Hoop pine on veneer lathe at Austral Plywood, 1932. Photo J A Lunn.

In Victoria, they looked to New Zealand’s tallest tree, the white pine or kahikatea (Dacrycarpus dacrydioides). Because white pine timber is soft, pale and odourless, it was considered ideal for butter boxes.

Every three months, Victoria imported around 1,200 cubic metres of white pine from New Zealand. However, many white pine forests, which grew on accessible swamp lowlands, had already been cleared for agriculture. What remained was limited. As butter factories spread across New Zealand and export markets were secured, the country felled and milled what remained of this timber along the Waihou River.

New South Wales and Queensland mainly used Australia’s hoop pine, which grew naturally in rainforests in both states. Like New Zealand’s white pine, it was known to be non-tainting.

There was much controversy about the most suitable timber between the two species for butter boxes. The general opinion in Australia then was that white pine was the only timber that did not taint butter. However, they were more ambivalent overseas.

Messrs D G Brims veneer wire band butter box factory at Milton in Brisbane, 1932. Photo J A Lunn.

The London correspondent of the Sydney Morning Herald wrote in 1906:

“It is not the case that buyers and handlers of colonial butter here, bother themselves at all about the wood of which the boxes are made. I speak in reference to the frequent statements in the Australian papers regarding criticism of the Queensland pine boxes. I have spoken about this matter to several practical men, and they tell me that no objection has been raised to the use of these boxes, and there is no evidence that can be got at here that butter packed in Queensland pine boxes is ‘tainted’ on arrival after its long passage. English buyers prefer a white box, and the New Zealand kauri pine box would, if the point were raised, be preferred to the Queensland box, but the matter as regards this end of the business is of extreme insignificance”.

In 1903-4, the newly formed Commonwealth government increased the butter export business. Queensland expected it would obtain the lion’s share of the manufacture of butter boxes because of the suitable properties of hoop pine. By 1918 of the 25 million super feet of pine required annually in Australia for butter boxes, most of it came from Queensland. The Queensland export trade in butter alone required over 1.25 million boxes per year.
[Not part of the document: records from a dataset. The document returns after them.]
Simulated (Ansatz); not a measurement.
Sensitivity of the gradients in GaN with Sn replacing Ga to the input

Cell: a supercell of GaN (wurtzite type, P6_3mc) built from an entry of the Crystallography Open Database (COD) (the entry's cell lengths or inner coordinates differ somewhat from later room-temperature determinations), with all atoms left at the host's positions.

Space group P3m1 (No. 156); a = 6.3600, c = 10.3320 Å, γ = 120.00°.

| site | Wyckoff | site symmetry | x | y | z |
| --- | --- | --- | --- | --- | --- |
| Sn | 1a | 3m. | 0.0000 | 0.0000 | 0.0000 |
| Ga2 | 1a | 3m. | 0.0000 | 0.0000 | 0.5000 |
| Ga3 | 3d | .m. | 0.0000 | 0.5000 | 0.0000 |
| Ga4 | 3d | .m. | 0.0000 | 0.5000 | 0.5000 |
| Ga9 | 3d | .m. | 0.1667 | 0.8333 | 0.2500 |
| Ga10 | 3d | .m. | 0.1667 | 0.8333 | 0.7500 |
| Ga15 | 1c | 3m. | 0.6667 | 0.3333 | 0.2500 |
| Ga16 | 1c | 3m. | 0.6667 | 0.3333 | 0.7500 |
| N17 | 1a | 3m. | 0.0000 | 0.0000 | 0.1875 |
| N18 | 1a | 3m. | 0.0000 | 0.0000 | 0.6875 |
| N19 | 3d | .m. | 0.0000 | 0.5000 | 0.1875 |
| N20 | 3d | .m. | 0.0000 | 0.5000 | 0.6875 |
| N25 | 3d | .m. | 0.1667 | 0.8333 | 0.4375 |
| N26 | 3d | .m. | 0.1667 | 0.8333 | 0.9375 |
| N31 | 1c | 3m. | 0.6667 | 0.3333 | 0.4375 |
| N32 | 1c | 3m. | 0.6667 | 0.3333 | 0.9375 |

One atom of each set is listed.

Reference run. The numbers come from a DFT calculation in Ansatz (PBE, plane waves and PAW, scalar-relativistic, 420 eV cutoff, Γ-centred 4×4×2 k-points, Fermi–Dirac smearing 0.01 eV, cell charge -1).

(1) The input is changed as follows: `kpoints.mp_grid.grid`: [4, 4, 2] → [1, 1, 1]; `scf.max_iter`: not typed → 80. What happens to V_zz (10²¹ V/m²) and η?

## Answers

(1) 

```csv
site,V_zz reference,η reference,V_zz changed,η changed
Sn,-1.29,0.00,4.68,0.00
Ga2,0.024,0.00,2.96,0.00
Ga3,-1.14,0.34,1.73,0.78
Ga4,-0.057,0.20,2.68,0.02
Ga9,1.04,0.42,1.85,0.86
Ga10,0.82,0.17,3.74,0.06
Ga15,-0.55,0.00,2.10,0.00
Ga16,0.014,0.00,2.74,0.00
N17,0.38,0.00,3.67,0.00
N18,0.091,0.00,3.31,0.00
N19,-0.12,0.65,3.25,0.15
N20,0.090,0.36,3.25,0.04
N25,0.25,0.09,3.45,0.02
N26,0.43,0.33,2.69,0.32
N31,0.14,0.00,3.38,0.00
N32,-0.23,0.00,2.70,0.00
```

By 1920, as supplies of white pine dwindled due to an embargo of its export from New Zealand, the Queensland timber control authorities refused to make hoop pine available to Victorian butter box manufacturers. The Victorians were forced to substitute with hardwood. While possessing disadvantages, they believed they could meet immediate needs.

Western District Co-operative Box Company, which owned the butter factory at Warrnambool, bought abandoned agricultural land in the Otways and began harvesting mountain ash (Eucalyptus regnans) for a short period after a neutral coating of casein was developed to reduce the risk of taint.

Butter boxes were initially crudely made from wooden staves with nails holding the box together. They were continuously used until they fell into disrepair. They held 56 pounds (25.432 kilograms) of butter. As plywood manufacturing began, boxes were made with veneered wood, both band-sawn and rotary peeled and 3-plywood. They were strengthened by wire bindings. The machines used for stapling the box sides to the wire bindings were capable of producing 2,000 butter boxes every eight hours.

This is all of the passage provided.